I know what the answer is, in my own case.

And so I will proceed; hoping that if your honest answer to yourself is qualitatively like my own, you will find the remainder of this book to be of more than merely intellectual interest.

[Next up: regarding the argument from evil.]

[A very abbreviated and incomplete summary of the several hundred pages of argument preceding these chapters, can be found in my July 4th essay The Heart of Freedom.]


Jason Pratt said…
Off-topic: I just realized that somehow I had been totally omitting the link to the HoF essay, for the past several entries: the html code was there, but not the page address! ARGH!

Now fixed. {g} Sorry to anyone who was trying to link to it. Also, HoF links have now been supplied to all entries in this series (so that readers can get at least _some_ idea of what the several hundred pages of prior argumentation ends up at); and I have also built-in a new link to the first entry of the series, so a reader won't have to page back forever to find it. It's now available on all entry pages, too, at the bottom, in the footnote bracket that links to HoF.

(Once I complete the series of entries, I'll also go back and retitle them all with "Part X of Y" as an adder.)
Jason Pratt said…
Except, dang, it _still_ isn't working!! I don't get it--the code is the way it should be, all the other links work...

I hate html. sigh.

Until I fix it, here's the link for cut-n-pasting (I just verified it works from cutnpaste):
BK said…
Powerful stuff, Jason. Thanks.

P.S. I fixed the HoF link for you.
Jason Pratt said…
Thanks! Incidentally, what was wrong with the link?? Could you tell? (I've got to go back and try to replicate it for all the other Eth&t3rdPers entries, too, I think.)

Jason Pratt said…
Okay, I _think_ I've repaired all the links to HoF, by copy-pasting the repair BK made to all 3rdPers entries. (I tested a few of them, and they work; no reason yet to suppose the others won't.)

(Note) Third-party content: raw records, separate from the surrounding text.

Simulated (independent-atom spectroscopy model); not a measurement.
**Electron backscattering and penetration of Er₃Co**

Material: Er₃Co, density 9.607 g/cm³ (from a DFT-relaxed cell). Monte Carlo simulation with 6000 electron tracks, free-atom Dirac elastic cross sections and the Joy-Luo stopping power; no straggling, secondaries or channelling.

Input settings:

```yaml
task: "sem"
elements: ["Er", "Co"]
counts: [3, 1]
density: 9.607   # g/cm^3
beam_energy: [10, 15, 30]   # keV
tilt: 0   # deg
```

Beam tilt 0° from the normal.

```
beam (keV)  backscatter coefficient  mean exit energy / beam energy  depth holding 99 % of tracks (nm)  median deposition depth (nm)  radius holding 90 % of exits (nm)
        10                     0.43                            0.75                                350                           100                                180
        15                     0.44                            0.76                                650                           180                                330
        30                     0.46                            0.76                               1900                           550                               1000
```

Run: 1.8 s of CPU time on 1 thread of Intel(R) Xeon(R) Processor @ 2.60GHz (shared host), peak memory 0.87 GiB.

Still no clue why it didn't work before--except for a _very_ slight shift in the position of the letters in the paragraph when the copy-paste is made, the whole thing is visually identical. Weird. I suspect now, though, that the problem can be traced back to Microsoft Word, which has an annoying tendency to make quote marks into 'dialogue quote' marks automatically. So if I wrote the link in MSWord originally (which I suspect I did), and then copypasted it over here to the blogger engine, it might _look_ like generic quotes but the engine might _read_ it like dialogue quotes. In which case the html code would be spoofed: a link would show up but it wouldn't lead anywhere.

That's my current guess anyway. {shrug!}

BK said…
Yes, you are correct. The quote marks have to be the ones used in blogger. When you transfer something over from Word it often uses a different type of quote mark that needs to be replaced. I don't know why, I just know that's what the problem is.